Google has a new roadmap to ditch internet cookies, but major players in the ad tech industry are worried that the largest internet advertiser's strategy works against their own plans for a post-cookie world. There are concerns that Google’s latest plan prioritizes its own privacy kingdom, while locking ad tech rivals out of crucial access to internet users for the purposes of personalized advertising.
There were clues in Google's updated privacy timeline, released last week, that it has more fleshed out plans to test its cookie-free internet ad ecosystem known as the "Privacy Sandbox," rewarding publishers and advertisers with early adoption, along with an experimental period that will run into 2023. However, Google plans to also penalize ad tech vendors that try to use workarounds to continue business as usual outside its Privacy Sandbox. Mathieu Roche, co-founder and CEO of ID5, an advertising technology and identity firm that works with publishers, says it looked like Google was deploying the “carrot and the stick."
“FLoC and FLEDGE are the carrot and the olive branch, where [brands and publishers] can continue to do some of the things that are very valuable,” Roche says. “Privacy Budget is the stick that will restrict the ability for everybody else to work with user-level data. So, in contrast, [Google’s] user-level data assets can be more valuable.”
The so-called Privacy Budget, set to rollout in 2023, represents one of the biggest potential disruptions to internet advertisers, except for Google, by preventing practices like “fingerprinting” and “cross-site tracking,” which are how publishers and ad tech partners gather behavioral data on readers of their websites. The companies developing their own cookie alternatives and internet IDs say that Google has a transparent timeline for its pet initiatives like FLoC and FLEDGE in Privacy Sandbox, while it is still fuzzy on details about how third-parties will be affected by the restrictions imposed by Privacy Budget. In many cases, the effectiveness of alternative IDs, the cookie replacements that are being developed, depend on tactics like "fingerprinting" and "cross-site" tracking that Google is looking to shut down.
Meanwhile, Google gave a clear roadmap for the two key parts of the initiative that could prove successful for advertisers and publishers, known as FLoC and FLEDGE, showing that it would open them to testing in the fourth quarter this year, with plans for a transition period that could run until late 2023 and beyond. FLoC stands for Federated Learning of Cohorts, which attempts to use the Chrome web browser to create large sets of people with shared interests, so they don’t have to be targeted through personally identifiable information. FLEDGE is a similar experiment, where publishers and ad tech partners create the targeting cohorts.

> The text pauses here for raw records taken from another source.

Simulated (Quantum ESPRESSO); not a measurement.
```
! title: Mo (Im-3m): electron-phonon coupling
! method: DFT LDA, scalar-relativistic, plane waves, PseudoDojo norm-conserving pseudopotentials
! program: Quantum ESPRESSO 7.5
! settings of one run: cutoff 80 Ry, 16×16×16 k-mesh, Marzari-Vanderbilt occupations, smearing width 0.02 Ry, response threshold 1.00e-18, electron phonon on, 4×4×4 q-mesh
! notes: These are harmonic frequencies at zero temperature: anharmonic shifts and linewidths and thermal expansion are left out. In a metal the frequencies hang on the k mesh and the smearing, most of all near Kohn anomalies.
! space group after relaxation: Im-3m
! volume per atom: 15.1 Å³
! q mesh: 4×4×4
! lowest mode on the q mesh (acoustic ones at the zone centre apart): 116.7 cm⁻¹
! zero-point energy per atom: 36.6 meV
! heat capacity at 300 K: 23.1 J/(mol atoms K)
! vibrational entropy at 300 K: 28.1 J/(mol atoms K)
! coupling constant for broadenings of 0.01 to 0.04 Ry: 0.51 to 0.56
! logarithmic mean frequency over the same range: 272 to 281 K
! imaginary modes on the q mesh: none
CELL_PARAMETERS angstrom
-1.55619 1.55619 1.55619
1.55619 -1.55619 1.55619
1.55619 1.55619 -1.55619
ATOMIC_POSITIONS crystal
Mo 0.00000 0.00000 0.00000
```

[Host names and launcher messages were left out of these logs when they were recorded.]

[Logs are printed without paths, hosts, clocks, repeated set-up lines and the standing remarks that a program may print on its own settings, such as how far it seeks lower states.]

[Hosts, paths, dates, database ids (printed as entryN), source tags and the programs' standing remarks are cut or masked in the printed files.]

Google's tests have the potential to upend the entire internet advertising world, transitioning away from third-party tracking tools, which record every move a consumer makes online, and instead it relies on private anonymous data. The changes will affect all the publishers and vendors that have evolved over decades to deliver ads within Google's platform, and some vendors worry that their tactics of tracking will be ineffectual under the new rules.
All eyes are on Google as it tries to figure out how to erect a privacy-focused ad platform. Google’s Android software runs on 50% of devices in the U.S., according to a recent report from Consumer Research Intelligence Partners. Google’s Chrome web browser accounts for about 60% of internet users, and Google’s ad network serves 2 million websites and apps. Any changes to how those sites and apps can track consumers, whether through cookies or device IDs, will affect the publishers, brands and third-party ad tech vendors in Google’s ecosystem. Google generates the most internet advertising revenue in the world, notching $150 billion in 2020.